The last few days saw some interesting Chinese whispers where media reported some sort of fatwa by the market regulator SEBI to the exchanges to stop the trade of Indian indices in foreign exchanges. Based on these ‘facts’ opinions flew easy. Terms like de-globalisation, regressive, protectionist were offered. One commentator even argues that it would tempt MSCI index, a much followed international emerging market index to cut its India weightage. Another syndicated piece quotes someone as saying that this will in fact adversely impact the onshore market. In fact, the move is sensible. The comments are alarmist and simply wrong. If there is some high principle of killing your own business, perhaps that high principle has been compromised. There is no reason, India and Indian exchanges should not act in their self interest if current reality demands such a change.

Imagine if a corporate entity were to email a list of its vendors and customers on a daily basis to its nearest competitor. Really, this is what was happening. While BSE/NSE have shared data and branding for a fee when foreign exchanges were not competitors, now the very same entities are direct competitors. Now the loss to business is greater than the fee received from the foreign exchanges for data feeds and thus requires rethinking from a competitive landscape perspective. This is Adam Smith’s self interest and common sense, not some nationalist conspiracy theory of protectionism.

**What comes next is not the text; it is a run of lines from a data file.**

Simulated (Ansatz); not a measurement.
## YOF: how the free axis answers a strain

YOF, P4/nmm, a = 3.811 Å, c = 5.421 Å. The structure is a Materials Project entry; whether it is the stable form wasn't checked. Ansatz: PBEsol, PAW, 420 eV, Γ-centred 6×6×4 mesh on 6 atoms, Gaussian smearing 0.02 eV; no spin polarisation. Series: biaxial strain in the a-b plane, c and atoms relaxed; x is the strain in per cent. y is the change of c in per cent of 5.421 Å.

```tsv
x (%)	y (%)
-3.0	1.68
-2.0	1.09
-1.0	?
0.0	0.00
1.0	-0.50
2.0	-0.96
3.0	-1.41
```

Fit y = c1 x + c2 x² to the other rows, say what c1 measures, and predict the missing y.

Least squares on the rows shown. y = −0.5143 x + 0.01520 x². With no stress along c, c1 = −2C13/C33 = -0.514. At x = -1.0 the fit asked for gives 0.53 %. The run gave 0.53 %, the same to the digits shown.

As the regulator has clarified, there has been no direction to the exchanges to stop any trading in foreign exchanges. Mainly because that is not how it happens, as SEBI has no power to ban trading in overseas exchanges and attempting that would plainly be silly. At most the regulator could have convened a meeting and nudged the exchanges to act, which really is in their own interest.

The only handle Indian exchanges have over overseas exchanges trading of Indian products is the data based on which trades take place. So, for instance, the Singapore exchange’s trading the Nifty futures would depend on the data of the index and also the data of the individual stocks comprising of the index to trade the contracts. If this data were stopped, there is a likelihood that the trading would become out of whack and inaccurate. A similar outcome is likely in single stock futures of Indian companies which have recently been announced by SGX and were probably the root cause of the action.

In other words, the life blood of several products, in particular the SGX Nifty contract, is the data feed of the prices of the underlying and to a limited extent the branding of Nifty itself. The Singapore exchange is clearly more competitive in terms of costs and taxes with no STT, stamp duty, capital gains tax etc. But it is wrong to compete with Singapore or Dubai in terms of lower taxation, though there is merit in some rationalisation of investment taxes as the RBI governor recently pointed out. India cannot and should not compete with tax havens or the likes for a race to the bottom of taxation. We simply can’t afford that.

The key issue is commercial in nature. Though the numbers are not published, one can assume that the revenue from brand lending of Nifty and the data feeds is less than the lost revenue from bringing the trades onshore. Thus, the decision to restrict trades would have been taken by NSE in its self-interest. Similarly, nothing would be achieved unless other exchanges cooperated, as the same component stock’s price could be obtained from BSE.

Having said that, the task would be far more difficult if not impossible if the restriction were sought to be extended to currency derivatives. Any products which are not dependent on onshore data would not be impacted and there is no way to regulate or prohibit the same. However, such products are primarily highly competitive with little or no profits.

Finally, the end game for the exchanges is unclear, but there does appear to be some regulatory nudge towards the GIFT city SEZ. That is no bad thing, as that jurisdiction has exchanges which are owned by BSE and NSE, they offer a far lower tax impact and there is a policy reason to incentivise those rather than foreign owned trade venues. The very fact that the Singapore exchange lost nearly a tenth of its value on Monday’s early morning trade (and BSE gained) shows the impact on its profitability by its losing the index derivatives business. If SEBI does something to develop the Indian markets as it is mandated to do under its preamble, it is no bad thing. If the exchanges did anything else, it would breach their fiduciary duty to their own shareholders.